[Stable Diffusion] Prompt Sharing and Learning Thread

Gtg Gtg · Oct 28, 2023

Hi everyone, I was wondering if anybody knew the settings for kohya_ss for getting a realistic person, so face, body, everything? I tried many methods for "realism" online but they seem to fall short. I have a dataset of literally ~2000+ HQ images, some are professional images, while some are with phone cameras.
My current settings are here:
Batch 16 : Epoch 20 : Clip Skip 1 : all Learning Rates @ 0.0001 : Cosine Adafactor : No Warmup : 128 network/ 128 alpha
folder on 5 repeats e.g. 5_name

the 16 batch number was explained to me that since some of the images of my dataset is similar, I can make it 8, 16, 32 even and such

128 network so that I capture a lot of detail, and 128 alpha i'm not too sure, but I heard that the lower it is, the more flexible the AI?

devilkkw · Oct 28, 2023

Gtg Gtg said:
Hi everyone, I was wondering if anybody knew the settings for kohya_ss for getting a realistic person, so face, body, everything? I tried many methods for "realism" online but they seem to fall short. I have a dataset of literally ~2000+ HQ images, some are professional images, while some are with phone cameras.
My current settings are here:
Batch 16 : Epoch 20 : Clip Skip 1 : all Learning Rates @ 0.0001 : Cosine Adafactor : No Warmup : 128 network/ 128 alpha
folder on 5 repeats e.g. 5_name

the 16 batch number was explained to me that since some of the images of my dataset is similar, I can make it 8, 16, 32 even and such

128 network so that I capture a lot of detail, and 128 alpha i'm not too sure, but I heard that the lower it is, the more flexible the AI?

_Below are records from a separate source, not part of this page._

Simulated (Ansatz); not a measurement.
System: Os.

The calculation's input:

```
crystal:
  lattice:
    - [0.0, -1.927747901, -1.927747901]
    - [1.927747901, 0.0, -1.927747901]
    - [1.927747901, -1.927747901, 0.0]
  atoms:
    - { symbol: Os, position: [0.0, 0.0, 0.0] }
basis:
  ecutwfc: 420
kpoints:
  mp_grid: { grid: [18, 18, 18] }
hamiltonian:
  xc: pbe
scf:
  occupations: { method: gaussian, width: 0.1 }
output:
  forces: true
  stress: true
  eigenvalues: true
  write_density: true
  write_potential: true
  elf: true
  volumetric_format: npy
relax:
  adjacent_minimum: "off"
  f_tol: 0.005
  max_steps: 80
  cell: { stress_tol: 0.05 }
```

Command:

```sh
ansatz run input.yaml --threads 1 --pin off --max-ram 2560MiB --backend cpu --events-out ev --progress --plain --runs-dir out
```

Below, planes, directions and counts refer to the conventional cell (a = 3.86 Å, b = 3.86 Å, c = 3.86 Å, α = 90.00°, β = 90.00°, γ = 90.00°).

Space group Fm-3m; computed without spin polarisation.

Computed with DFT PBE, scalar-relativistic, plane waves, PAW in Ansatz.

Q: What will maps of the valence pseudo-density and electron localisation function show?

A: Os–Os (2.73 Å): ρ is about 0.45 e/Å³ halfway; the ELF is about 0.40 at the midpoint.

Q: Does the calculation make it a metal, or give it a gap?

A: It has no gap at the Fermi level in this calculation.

for character i get good result using realistic model for train, and Learning Rates default, with 1 epoch, 120 repeat (120_name) with 96 alpha and network size based on number of image.(add 10 for every image, for example if i use 8 image, my network size is 80).
Also if you want to train facial features, using less image( 2000 is too high) where the subject face is visible and view from different angle. remember to do good tag.
i usually use not over 12 image, and result is pretty good. use image with varius background give better result.

me3 · Oct 28, 2023

Gtg Gtg said:
Hi everyone, I was wondering if anybody knew the settings for kohya_ss for getting a realistic person, so face, body, everything? I tried many methods for "realism" online but they seem to fall short. I have a dataset of literally ~2000+ HQ images, some are professional images, while some are with phone cameras.
My current settings are here:
Batch 16 : Epoch 20 : Clip Skip 1 : all Learning Rates @ 0.0001 : Cosine Adafactor : No Warmup : 128 network/ 128 alpha
folder on 5 repeats e.g. 5_name

the 16 batch number was explained to me that since some of the images of my dataset is similar, I can make it 8, 16, 32 even and such

128 network so that I capture a lot of detail, and 128 alpha i'm not too sure, but I heard that the lower it is, the more flexible the AI?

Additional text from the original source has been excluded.